Wednesday, April 28, 2021

Review: Leonora in the Morning Light by Michaela Carter


Title: Leonora in the Morning Light
Author: Michaela Carter
Published: April 2021, Avid Reader Press
Format: ARC Paperback, 416 pages
Source: Publisher

For fans of Amy Bloom’s White Houses and Colm Tóibín’s The Master, a page-turning novel about Surrealist artist Leonora Carrington and the art, drama, and romance that defined her coming-of-age during World War II.

1940. A train carrying exiled German prisoners from a labor camp arrives in southern France. Within moments, word spreads that Nazi capture is imminent, and the men flee for the woods, desperate to disappear across the Spanish border. One stays behind, determined to ride the train until he reaches home, to find a woman he refers to simply as “her.”

1937. Leonora Carrington is a twenty-year-old British socialite and painter dreaming of independence when she meets Max Ernst, an older, married artist whose work has captivated Europe. She follows him to Paris, into the vibrant revolutionary world of studios and cafes where rising visionaries of the Surrealist movement like Andre Breton, Pablo Picasso, Lee Miller, Man Ray, and Salvador Dali are challenging conventional approaches to art and life. Inspired by their freedom, Leonora begins to experiment with her own work, translating vivid stories of her youth onto canvas and gaining recognition under her own name. It is a bright and glorious age of enlightenment—until the shadow of war looms over Europe and headlines emerge denouncing Max and his circle as “degenerates,” leading to his arrest and imprisonment. Left along as occupation spreads throughout the countryside, Leonora battles terrifying circumstances to survive, reawakening past demons that threaten to consume her.

As Leonora and Max embark on remarkable journeys together and apart, the full story of their tumultuous and passionate love affair unfolds, spanning time and borders as they seek to reunite and reclaim their creative power in a world shattered by war. When their paths cross with Peggy Guggenheim, an art collector and socialite working to help artists escape to America, nothing will be the same.

Based on true events and historical figures, Leonora in the Morning Light is an unforgettable story of love, art, and destiny that restores a twentieth-century heroine to her rightful place in our collective imagination.


My thoughts:  When I first heard about this novel, I was intrigued and I'm glad I decided to read it. I love historical fiction and love learning about new people and that's exactly what I got from this book.

I will be the first to admit that I had no idea who Leonora Carrington was prior to reading this book but I found myself completely drawn in to this story once I started reading it. I loved how the author was able to give us so much detail and while I know there was some blending of fact and fiction - this is historical fiction after all - I still feel as if I learned quite a bit. 

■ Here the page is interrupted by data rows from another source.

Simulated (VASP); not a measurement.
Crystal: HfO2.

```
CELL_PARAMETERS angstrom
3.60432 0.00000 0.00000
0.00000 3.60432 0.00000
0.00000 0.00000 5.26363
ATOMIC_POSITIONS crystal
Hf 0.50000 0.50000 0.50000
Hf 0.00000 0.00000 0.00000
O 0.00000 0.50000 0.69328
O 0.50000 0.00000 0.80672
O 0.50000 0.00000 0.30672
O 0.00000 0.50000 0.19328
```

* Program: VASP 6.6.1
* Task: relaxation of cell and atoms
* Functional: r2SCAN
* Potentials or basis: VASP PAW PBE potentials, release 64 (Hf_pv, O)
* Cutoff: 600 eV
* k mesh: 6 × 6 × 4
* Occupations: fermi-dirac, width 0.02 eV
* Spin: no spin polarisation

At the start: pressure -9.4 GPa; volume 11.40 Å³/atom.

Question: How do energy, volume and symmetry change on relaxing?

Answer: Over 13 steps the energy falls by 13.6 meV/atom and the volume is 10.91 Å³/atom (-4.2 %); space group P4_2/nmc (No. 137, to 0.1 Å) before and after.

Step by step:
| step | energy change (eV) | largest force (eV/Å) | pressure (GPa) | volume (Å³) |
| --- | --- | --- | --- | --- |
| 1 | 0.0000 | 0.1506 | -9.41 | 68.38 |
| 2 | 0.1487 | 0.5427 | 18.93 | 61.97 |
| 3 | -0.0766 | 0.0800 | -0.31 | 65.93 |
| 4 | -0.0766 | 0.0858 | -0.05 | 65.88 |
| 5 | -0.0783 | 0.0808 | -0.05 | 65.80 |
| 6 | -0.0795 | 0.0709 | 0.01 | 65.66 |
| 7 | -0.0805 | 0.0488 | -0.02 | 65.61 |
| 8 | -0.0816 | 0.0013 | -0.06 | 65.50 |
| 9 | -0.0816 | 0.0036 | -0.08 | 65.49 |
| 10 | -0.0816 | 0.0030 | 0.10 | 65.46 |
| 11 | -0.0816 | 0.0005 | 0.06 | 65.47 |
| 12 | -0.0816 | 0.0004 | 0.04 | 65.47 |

I think the author really highlighted quite well just what life was like for artists during WWII. It wasn't as if they were victims persay, yet they were still considered outcasts. I feel I could experience their lives as artists, the struggles they had due to their lifestyle as well as living in Europe during WWII. 

I also appreciated learning a bit about surrealist artists and their work. Again, not knowing much about art and the art world, I found this to be quite interesting. Being in their world for just a little while was quite a trip. Even the writing in certain sections had a dreamlike quality to it, which certainly fit the surrealism theme.

This book spans genres - touching on both historical fiction and art history and I definitely felt like I walked away learning quite a bit. I enjoyed the book quite a lot and now am itching to go visit a museum to see some of Leonora's works of art. I love when I read something that leaves me wanting more. Don't you?